Can the Rebels pull off another miraculous upset of the Crimson Tide?

“We can do science,” Carl Sagan wrote in Cosmos, “and with it we can improve our lives.”

So let us do science*, and by so doing improve our lives. The hypothesis we’ll be looking at today is “Ole Miss can beat Alabama for the third year in a row.”

We’ll test this hypothesis with a relatively straightforward procedure: Compare and contrast the relative strengths and weaknesses of the two participants in Saturday afternoon’s game in Oxford, Mississippi.

Alabama is ranked no. 1 in the country, while Mississippi is ranked no. 19. (Edge: Alabama.) The Crimson Tide are no. 1 in Football Outsiders’ S&P+, while the Rebels are no. 8. (Edge: Alabama.) Ole Miss is no. 3 in FO’s Offensive S&P+, while Alabama is no. 12. (Edge: Ole Miss.) But Alabama is no. 2 in Defensive S&P+, while Ole Miss is no. 62. (Edge: Alabama.)

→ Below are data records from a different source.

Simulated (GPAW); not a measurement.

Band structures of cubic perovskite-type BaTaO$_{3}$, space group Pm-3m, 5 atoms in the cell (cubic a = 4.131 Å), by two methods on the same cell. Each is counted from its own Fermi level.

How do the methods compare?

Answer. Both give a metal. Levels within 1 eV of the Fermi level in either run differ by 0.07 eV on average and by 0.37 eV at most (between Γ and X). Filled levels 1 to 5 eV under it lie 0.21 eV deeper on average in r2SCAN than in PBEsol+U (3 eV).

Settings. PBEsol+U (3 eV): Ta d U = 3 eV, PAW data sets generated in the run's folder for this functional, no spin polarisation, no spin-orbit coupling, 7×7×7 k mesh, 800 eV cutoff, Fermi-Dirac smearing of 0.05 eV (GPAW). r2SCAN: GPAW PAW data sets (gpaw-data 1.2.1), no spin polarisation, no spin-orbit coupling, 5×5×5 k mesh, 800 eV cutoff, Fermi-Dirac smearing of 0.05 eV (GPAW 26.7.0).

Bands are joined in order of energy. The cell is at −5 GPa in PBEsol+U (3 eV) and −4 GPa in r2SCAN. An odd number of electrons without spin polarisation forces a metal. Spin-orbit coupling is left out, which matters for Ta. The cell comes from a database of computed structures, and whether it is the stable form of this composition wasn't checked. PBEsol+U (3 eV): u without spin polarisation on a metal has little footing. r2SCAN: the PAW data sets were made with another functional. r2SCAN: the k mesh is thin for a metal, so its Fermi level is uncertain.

Alabama’s offense is led by a quarterback named Jalen Hurts, while Ole Miss’s offense is led by a quarterback named Chad Kelly. (Edge: Alabama … and really, all headline writers in America.) Hurts has thrown one interception so far, while Kelly already has three. (Edge: Alabama.) But Kelly leads the SEC in total QBR, while Hurts is 10th. (Edge: Ole Miss.)

Alabama won its first game by 46 points (over then-no. 20 USC) but its second game by just 28 more, prompting “ass-chewings” on the sideline from coach Nick Saban. Ole Miss lost its first game by 11 points (to then-no. 4 Florida State) and won its second by 25, prompting no known “ass-chewings” from coach Hugh Freeze. (Edge: Alabama if you’re pro-ass-chewing, Ole Miss if you’re anti-ass-chewing.)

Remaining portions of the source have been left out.